To understand how the genocide came about, we need to know a bit about the people. There are two main ethnic groups in Rwanda: Hutus, who make up about 85% of the population and the Tutsis, who are a minority but have long dominated the country. Before European colonisers arrived in the late 19th Century, the Tutsis were mostly aristocratic cattle herders; the Hutus were mainly peasant farmers.
The two groups share the same language and the both are majority Christian. In 1959, the Hutus overthrew the Tutsi monarchy and tens of thousands of Tutsis fled to neighbouring countries, including Uganda. Decades later in the late 1980s, Tutsi refugees in Uganda - supported by some moderate Hutus - formed the Rwandan Patriotic Front (RPF), led by Paul Kagame, the current Rwandan president.
Their aim was to overthrow the Hutu President Juvenal Habyarimana and secure the right to return to their homeland. The RPF invaded Rwanda in 1990. But In August 1993, after several attacks and months of negotiation, a peace accord was signed between President Habyarimana and the RPF, but it did little to stop the continued unrest.
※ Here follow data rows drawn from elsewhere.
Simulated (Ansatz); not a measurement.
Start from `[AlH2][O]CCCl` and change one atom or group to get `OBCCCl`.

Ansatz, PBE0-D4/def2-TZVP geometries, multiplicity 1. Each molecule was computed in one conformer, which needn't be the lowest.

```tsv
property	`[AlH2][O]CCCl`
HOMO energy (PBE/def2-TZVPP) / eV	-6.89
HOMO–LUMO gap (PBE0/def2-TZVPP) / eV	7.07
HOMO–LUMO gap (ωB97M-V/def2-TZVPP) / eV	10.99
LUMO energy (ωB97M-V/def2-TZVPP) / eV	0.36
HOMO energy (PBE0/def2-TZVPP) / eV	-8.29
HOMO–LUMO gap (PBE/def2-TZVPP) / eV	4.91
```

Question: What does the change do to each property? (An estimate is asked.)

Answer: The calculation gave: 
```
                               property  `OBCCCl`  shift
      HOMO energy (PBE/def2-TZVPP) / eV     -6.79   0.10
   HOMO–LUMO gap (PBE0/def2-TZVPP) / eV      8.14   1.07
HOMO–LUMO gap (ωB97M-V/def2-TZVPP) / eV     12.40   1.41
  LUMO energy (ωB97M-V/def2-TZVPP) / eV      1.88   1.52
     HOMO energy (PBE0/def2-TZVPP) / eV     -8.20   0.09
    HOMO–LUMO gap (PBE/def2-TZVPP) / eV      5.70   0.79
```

Then came the event that sparked the genocide. On the night of 6 April 1994 a plane carrying President Habyarimana and his Burundian counterpart Cyprien Ntaryamira - both Hutus - was shot down, killing everyone on board. The mystery of who shot down the plane endures to this day.
Hutu extremists blamed the RPF and immediately started a well-organised campaign of slaughter. The RPF said the plane had been shot down by Hutus to provide an excuse for the genocide. Within hours, a campaign of violence spread from the capital Kigali throughout the country, which would not stop for three months.
The genocide was carried out with meticulous organisation. Lists of government opponents were handed out to militias who went and killed them, along with all of their families. Neighbours killed neighbours and some husbands even killed their Tutsi wives, saying they would be killed if they refused.
At the time, ID cards had people's ethnic group on them, so militias set up roadblocks where Tutsis were slaughtered, often with machetes. Thousands of Tutsi women were taken away and kept as sex slaves. This leads to another question: How could the international community allow this to happen?
Let’s start with the UN. The UN and Belgium actually had forces in Rwanda – but the UN mission was not given a mandate to intervene and stop the killing. The UN force commander in Rwanda sent a now infamous cable to the UN headquarters in New York.
In it he warned of intelligence about a Hutu plan to exterminate Tutsis. A response came the same day, from the desk of Kofi Annan, head of U. N.
peacekeeping at the time, failing to act on the recommendations. Three months later, all the warnings came true. The French, who were allies of the Hutu government, sent a special force to evacuate their citizens but were accused of not doing enough to stop the slaughter Paul Kagame, Rwanda's current president, has accused France of backing those who carried out the massacres - a charge denied by Paris.
Meanwhile the US didn’t want to get involved in another African conflict after The Battle of Mogadishu, which lead to the death of 18 US soldiers in Somalia a year earlier. So what made the killings so organised? Rwanda has always been a tightly controlled society, organised like a pyramid from each district up to the top of government.
The then governing party, MRND, had a youth wing called the Interahamwe, which was turned into a militia to carry out the slaughter. Weapons and hit lists were handed out to local groups, who knew exactly where to find their targets. The Hutu extremists set up a radio stations and newspapers which broadcast hate propaganda, urging people to "weed out the cockroaches" – meaning kill the Tutsis.
The well-organised RPF, backed by Uganda's army, gradually seized more territory, until 4 July, when its forces marched into the capital, Kigali. Some two million Hutus - both civilians and some of those involved in the genocide - then fled across the border into DR Congo, at that time called Zaire, fearing revenge attacks. Many also fled to Tanzania and Burundi.
Two weeks later, on 18 July, the RPF announced that the war is over, declared a cease-fire and named Pastor Bizimungu as president. Human rights groups say the RPF killed thousands of Hutu civilians as they took power - and more after they went into DR Congo to pursue the Interahamwe. The RPF denies this.
What’s Rwanda like now? RPF leader and current President Paul Kagame has been hailed for overseeing rapid economic growth in the tiny country. He has also tried to turn Rwanda into a technological hub.
But his critics say he does not tolerate dissent and several opponents have met unexplained deaths. Have the guilty faced justice? More than 1.
2 million people were tried in local courts for their role in the genocide and dozens of senior Hutu officials were convicted at a UN tribunal in neighbouring Tanzania. It is now illegal to talk about ethnicity in Rwanda - the government says this is to prevent more bloodshed but some say it prevents true reconciliation and is just putting a lid on tensions, which might only boil over again in the future.